Python Logging: An In-Depth Tutorial

Python Logging: An In-Depth Tutorial - The Python logging module comes with the standard library and provides basic logging features. By setting it up correctly, a log message can

As applications become more complex, having good logs can be very useful, not only when debugging but also to provide insight for application issues/performance.

The Python standard library comes with a logging module that provides most of the basic logging features. By setting it up correctly, a log message can bring a lot of useful information about when and where the log is fired as well as the log context, such as the running process/thread.

Despite the advantages, the logging module is often overlooked as it takes some time to set up properly and, although complete, in my opinion, the official logging doc at https://docs.python.org/3/library/logging.html does not really give logging best practices or highlight some logging surprises.

This Python logging tutorial is not meant to be a complete document on the logging module but rather a “getting started” guide that introduces some logging concepts as well as some “gotchas” to watch out for. The post will end with best practices and contain some pointers to more advanced logging topics.

Please note that all code snippets in the post suppose that you have already imported the logging module:

import logging

Concepts for Python Logging

This section gives an overview on some concepts that are often encountered in the logging module.

Python Logging Levels

The log level corresponds to the “importance” a log is given: an “error” log should be more urgent then than the “warn” log, whereas a “debug” log should be useful only when debugging the application.

There are six log levels in Python; each level is associated with an integer that indicates the log severity: NOTSET=0, DEBUG=10, INFO=20, WARN=30, ERROR=40, and CRITICAL=50.

All the levels are rather straightforward (DEBUG < INFO < WARN ) except NOTSET, whose particularity will be addressed next.

Python Logging Formatting

The log formatter basically enriches a log message by adding context information to it. It can be useful to know when the log is sent, where (Python file, line number, method, etc.), and additional context such as the thread and process (can be extremely useful when debugging a multithreaded application).

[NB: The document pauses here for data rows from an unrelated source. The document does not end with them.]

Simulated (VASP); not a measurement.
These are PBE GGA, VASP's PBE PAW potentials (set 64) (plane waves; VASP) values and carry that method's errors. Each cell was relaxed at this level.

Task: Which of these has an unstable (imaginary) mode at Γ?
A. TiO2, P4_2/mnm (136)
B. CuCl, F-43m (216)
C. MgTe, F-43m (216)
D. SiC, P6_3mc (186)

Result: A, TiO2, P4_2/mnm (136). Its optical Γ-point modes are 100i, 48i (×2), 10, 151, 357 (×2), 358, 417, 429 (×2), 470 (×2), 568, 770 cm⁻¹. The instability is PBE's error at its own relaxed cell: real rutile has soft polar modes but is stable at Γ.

For example, when a log “hello world” is sent through a log formatter:

"%(asctime)s — %(name)s — %(levelname)s — %(funcName)s:%(lineno)d — %(message)s"

it will become

2018-02-07 19:47:41,864 - a.b.c - WARNING - <module>:1 - hello world

Python Logging Handler

The log handler is the component that effectively writes/displays a log: Display it in the console (via StreamHandler), in a file (via FileHandler), or even by sending you an email via SMTPHandler, etc.

Each log handler has 2 important fields:

A formatter which adds context information to a log.
A log level that filters out logs whose levels are inferior. So a log handler with the INFO level will not handle DEBUG logs.

The standard library provides a handful of handlers that should be enough for common use cases: https://docs.python.org/3/library/logging.handlers.html#module-logging.handlers. The most common ones are StreamHandler and FileHandler:

console_handler = logging.StreamHandler()
file_handler = logging.FileHandler("filename")

Python Logger

Logger is probably the one that will be used directly the most often in the code and which is also the most complicated. A new logger can be obtained by:

toto_logger = logging.getLogger("toto")

A logger has three main fields:

Propagate: Decides whether a log should be propagated to the logger’s parent. By default, its value is True.
A level: Like the log handler level, the logger level is used to filter out “less important” logs. Except, unlike the log handler, the level is only checked at the “child” logger; once the log is propagated to its parents, the level will not be checked. This is rather an un-intuitive behavior.
Handlers: The list of handlers that a log will be sent to when it arrives to a logger. This allows a flexible log handling—for example, you can have a file log handler that logs all DEBUG logs and an email log handler that will only be used for CRITICAL logs. In this regard, the logger-handler relationship is similar to a publisher-consumer one: A log will be broadcast to all handlers once it passes the logger level check.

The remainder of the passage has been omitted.